FORMER LABOUR leader Pat Rabbitte has appeared to rule out any prospect of his party supporting the Government’s four-year budgetary plan.
Mr Rabbitte told the Dáil yesterday that the same Fianna Fáil Ministers, who inherited an economy in 1997 in pristine condition, were now reduced to pleading for bipartisan support to keep the International Monetary Fund from the door.
“To hell with phoney consensus. We need a fresh start,” said Mr Rabbitte. “We need a new government with a mandate, not some behind-closed doors formula for paralysis.”
Speaking during the resumed debate on the bank guarantee, Mr Rabbitte said that 20 years from now historians and economists would still be attempting to measure the scale of the dereliction of duty on the part of Fianna Fáil-led governments. “A generation of our people will pay the price. It is not clear if our economic sovereignty will survive the consequences,” he said. “Now the talk is of consensus and shared analysis and mock humility.”
Mr Rabbitte said that in no other country in the world would the same politicians be still in charge. “There can be no recovery until they are gone,” he added.
In 1997, he said, “Fianna Fáil and their PD allies” had inherited an economy in surplus. “A dozen years later, the economy is bust and our society is broken,” he added.
Fine Gael’s Deirdre Clune said the stark problem in December’s budget would be how the State could bridge the €20 billion gap between income and expenditure.

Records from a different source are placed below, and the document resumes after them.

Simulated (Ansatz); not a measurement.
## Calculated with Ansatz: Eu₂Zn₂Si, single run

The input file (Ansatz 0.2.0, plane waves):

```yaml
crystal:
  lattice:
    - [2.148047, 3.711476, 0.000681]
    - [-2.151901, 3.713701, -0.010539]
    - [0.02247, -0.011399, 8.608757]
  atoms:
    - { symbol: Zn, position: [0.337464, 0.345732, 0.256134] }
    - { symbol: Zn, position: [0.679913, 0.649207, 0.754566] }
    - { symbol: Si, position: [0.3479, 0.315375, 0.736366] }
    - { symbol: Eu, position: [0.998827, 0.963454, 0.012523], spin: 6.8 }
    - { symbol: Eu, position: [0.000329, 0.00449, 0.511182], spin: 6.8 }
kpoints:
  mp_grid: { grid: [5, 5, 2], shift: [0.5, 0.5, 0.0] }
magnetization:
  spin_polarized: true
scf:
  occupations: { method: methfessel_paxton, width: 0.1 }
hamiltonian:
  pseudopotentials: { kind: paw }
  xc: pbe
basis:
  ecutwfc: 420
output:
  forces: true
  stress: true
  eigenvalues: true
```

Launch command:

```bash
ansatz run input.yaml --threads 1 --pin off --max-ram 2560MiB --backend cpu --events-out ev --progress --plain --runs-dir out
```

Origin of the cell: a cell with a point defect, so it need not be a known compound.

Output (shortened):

“It is a challenge for all parties,” she added. “Fine Gael will not be found wanting in contributing to that debate. We welcome the letter from the Taoiseach yesterday and that from the leader of the Green Party, Deputy John Gormley.”
Ms Clune said full financial information would have to be provided to all parties. Tánaiste Mary Coughlan, she added, had earlier said that departmental expenditure would not be available until budget day.
“Unless the Government knows what it has to spend, how can the Oppostiion propose options?” she asked.
“The questions that have been raised seriously concern me and others on this side of the House. We need full information.” The Government’s banking policy had failed, said Ms Clune.
“We are facing a scenario in which our ratio of debt to GDP will peak at 32 per cent this year,” she added. “This is unheard of and has consequences for every man, woman and child in the country.”
Sinn Féin’s Aengus Ó Snodaigh said it was vital to differentiate between senior management and ground-level staff in the banking sector.
People were angry with the banks, he said.
“They are angry at the seemingly untouchable fat cats, the Seán FitzPatricks, the Michael Fingletons and so on,” he added.
“They are right to be. But some people are directing their anger at the more accessible ground-level staff in banks. They are wrong to do so.”
Minister of State for Health Áine Brady said that although the economic situation was serious, it could and would be managed. “Difficult though it has been, we have had to take steps to ensure that we continue to have a functioning banking system with banks soundly capitalised and providing normal banking services such as safeguarding deposits and prudently lending money to real people in the real economy.”
Ms Brady said that “whatever the past sins of our banks, and they are many, it is an inescapable fact that they have a fundamental role to play as we move into the future”.
Efforts must now be dedicated to restoring sustainability to the public finances and achieving a general deficit of below 3 per cent by 2014, she added.